ACADEMIC CIVIC ENGAGEMENT (ACE)
Academic civic engagement (ACE) is an educational approach that encourages students to learn in community contexts. Students consider community-based experiences in relation to classroom learning and apply academic knowledge and skills to strengthen communities as an integrated component of an academic course. Often referred to as community-based research, service-learning, community-based learning and public scholarship, academic civic engagement facilitates the development of skills, habits of mind and relationships that prepare students for future internship, research, civic leadership and work roles.
This program is a collaboration between the Piper Center and faculty, helping students connect civic and community engagement to classroom learning. Specifically, the Piper Center supports students through workshops, consultation on project design, community partnership development, classroom presentations or field-trips, coordination of logistics, and student coaching.
Academic Civic Engagement Course and Project Descriptions
* 2012-2013 - Academic Year (28 courses)
* 2011-2012 - Academic Year (26 courses)
* 2010-2011 - Academic Year (28 courses)
* 2009-2010 - Academic Year (22 courses)
* 2008-2009 - Academic Year (15 courses)
A Student's Guide to Civic Engagement: What is Civic Engagement and Why Should You Care?
Laura Romeyn ’12 & Ben Golden ’12 spent the summer working with Professor Eric Fure-Slocum tacking the question: How can academic civic engagement contribute to students’ introduction to a liberal arts college?

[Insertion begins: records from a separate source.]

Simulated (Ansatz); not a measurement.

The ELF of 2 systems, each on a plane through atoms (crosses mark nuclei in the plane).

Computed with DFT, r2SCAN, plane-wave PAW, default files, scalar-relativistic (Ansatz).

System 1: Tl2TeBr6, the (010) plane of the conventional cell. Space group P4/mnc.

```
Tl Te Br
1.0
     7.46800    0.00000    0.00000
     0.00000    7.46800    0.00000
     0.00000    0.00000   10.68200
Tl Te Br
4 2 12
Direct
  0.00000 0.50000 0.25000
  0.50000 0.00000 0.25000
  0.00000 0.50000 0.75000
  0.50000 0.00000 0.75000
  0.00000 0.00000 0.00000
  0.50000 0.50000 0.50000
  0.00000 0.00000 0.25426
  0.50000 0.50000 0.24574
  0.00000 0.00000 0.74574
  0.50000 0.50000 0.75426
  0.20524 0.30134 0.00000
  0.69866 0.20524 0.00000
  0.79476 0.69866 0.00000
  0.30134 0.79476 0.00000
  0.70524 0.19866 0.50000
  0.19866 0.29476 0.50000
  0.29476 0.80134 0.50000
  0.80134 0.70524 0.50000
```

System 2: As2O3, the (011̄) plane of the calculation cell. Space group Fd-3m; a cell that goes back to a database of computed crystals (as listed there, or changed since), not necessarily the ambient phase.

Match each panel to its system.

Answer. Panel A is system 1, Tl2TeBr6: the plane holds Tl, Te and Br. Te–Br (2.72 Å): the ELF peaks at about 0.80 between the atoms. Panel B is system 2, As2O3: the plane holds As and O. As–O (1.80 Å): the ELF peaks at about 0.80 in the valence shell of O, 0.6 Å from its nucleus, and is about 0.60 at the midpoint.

After the Welcome Center: Renewing Conversations about Immigration & Diversity in Faribault
Maria Ward ’12 & Taryn Arbeiter ’12 authored a comprehensive report on immigration and diversity in Faribault as part of a CURI research project that was supervised by Kathy Tegtmeyer Pak. This project was an extension of community-based research conducted by students in Immigration and Citizenship (PSCI 350) in the spring of 2011.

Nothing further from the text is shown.